JC / Railbird

Miscellany Archive

A Year to Forget

Barely a week into the new year and already 2005 seems so long ago. I guess that speaks to what an abysmal year in racing it was: 2005 opened with indictments against 17 people for race fixing, fraud, and conspiracy; it closed with the retirement of Afleet Alex. In the months between, the Jockeys’ Guild collapsed into scandal and insolvency, three jockeys died, and NYRA barely escaped bankruptcy. In Massachusetts, Suffolk Downs cancelled the Massachusetts Handicap and Northampton Fair cancelled thoroughbred racing permanently. No, it wasn’t a very good year. Bill Finley, Jay Privman, and Jennie Rees catalog the woes and say goodbye to 12 months they’d all rather forget.

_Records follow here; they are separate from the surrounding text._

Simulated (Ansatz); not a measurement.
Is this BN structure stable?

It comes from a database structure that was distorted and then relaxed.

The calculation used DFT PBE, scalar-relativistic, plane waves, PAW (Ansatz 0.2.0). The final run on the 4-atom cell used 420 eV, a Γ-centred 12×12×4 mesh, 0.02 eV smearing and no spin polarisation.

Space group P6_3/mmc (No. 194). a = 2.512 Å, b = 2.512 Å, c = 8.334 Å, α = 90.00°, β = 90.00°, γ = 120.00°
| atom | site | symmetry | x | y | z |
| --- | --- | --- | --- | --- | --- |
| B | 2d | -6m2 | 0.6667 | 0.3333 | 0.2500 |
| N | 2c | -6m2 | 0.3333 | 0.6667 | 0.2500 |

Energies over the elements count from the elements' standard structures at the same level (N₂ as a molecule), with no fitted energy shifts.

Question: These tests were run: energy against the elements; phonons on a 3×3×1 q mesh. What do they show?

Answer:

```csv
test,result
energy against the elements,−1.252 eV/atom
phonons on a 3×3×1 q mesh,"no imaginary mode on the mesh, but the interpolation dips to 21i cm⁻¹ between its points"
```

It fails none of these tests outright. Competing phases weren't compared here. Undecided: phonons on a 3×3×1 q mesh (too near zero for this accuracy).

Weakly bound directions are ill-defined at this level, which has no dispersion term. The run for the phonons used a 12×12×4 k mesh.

Of course, it wasn’t all bad …
On the track: Afleet Alex amazed in the Preakness and then triumphed in the Belmont, Rock Hard Ten showed his true talent in the Strub and Goodwood, Ghostzapper dazzled in the Met Mile, Lost in the Fog wowed crowds in every race he ran before the Breeders’ Cup Sprint, and Megahertz proved again and again what a dynamo she was on the turf, winning four out of six starts with her patented late kick.
In the press: This was John Scheinman’s year. Whether writing about a stakes race or the last start of a local favorite, the Washington Post racing correspondent delivered consistently fantastic coverage of the Maryland-Virginia circuit.

Odds & Ends

In his Lowell Sun column this week, Paul Daley interviews Gary Donahue, a jockey paralyzed in 1986. Until dismissed from the position in 2003, Donahue was co-chairperson of the Jockeys’ Guild Disabled Jockeys Fund. His questions about the fund’s depletion helped set in motion the changes in Jockeys’ Guild management made last Tuesday.

There’s an interesting Letter to the Editor in last Friday’s Daily Racing Form from one Lenny Moon of Maryland, who writes to suggest that the public be given information about how horses behave in NYRA’s detention barn. “It is unfair to everyone who wagers to have such critical information withheld,” he says, referring specifically to the poor performances of Lost in the Fog and Joey P. on Breeders’ Cup Day after both were supposedly rattled in the detention barn. This isn’t a bad idea: Most horses that I saw in the Saratoga detention barn last summer took to the quarantine without problem, but a few freaked out (sometimes violently) at the change in routine or at the barn area itself and only a small number of those were scratched before a race because of their distress. The rest were sent to the track nervous or already spent. There must be a way this information could be codified and disseminated, much like shoe changes and overweights are, before races.

The December issue of the Atlantic Monthly has a great short article about the business of slot machines (no link because the article is available online only to subscribers). I never play the things — I find chasing after dumb luck dull and most casino/racino environments depressing — but I’m obviously in the minority. Among the surprising statistics cited in the article: “America now has twice as many publicly available gambling devices that take money — slot and video poker machines and electronic lottery outlets — as it does ATMs that dispense it … This year a record 73 million Americans will visit one of 1,200 gambling joints now stretching from coast to coast … More than a quarter of American adults now list gambling as their No. 1 entertainment choice.” More than a quarter of adults? Who are these people? More importantly, how can racing find them?

Et Tu, DRF?

The Daily Racing Form starts a poker column.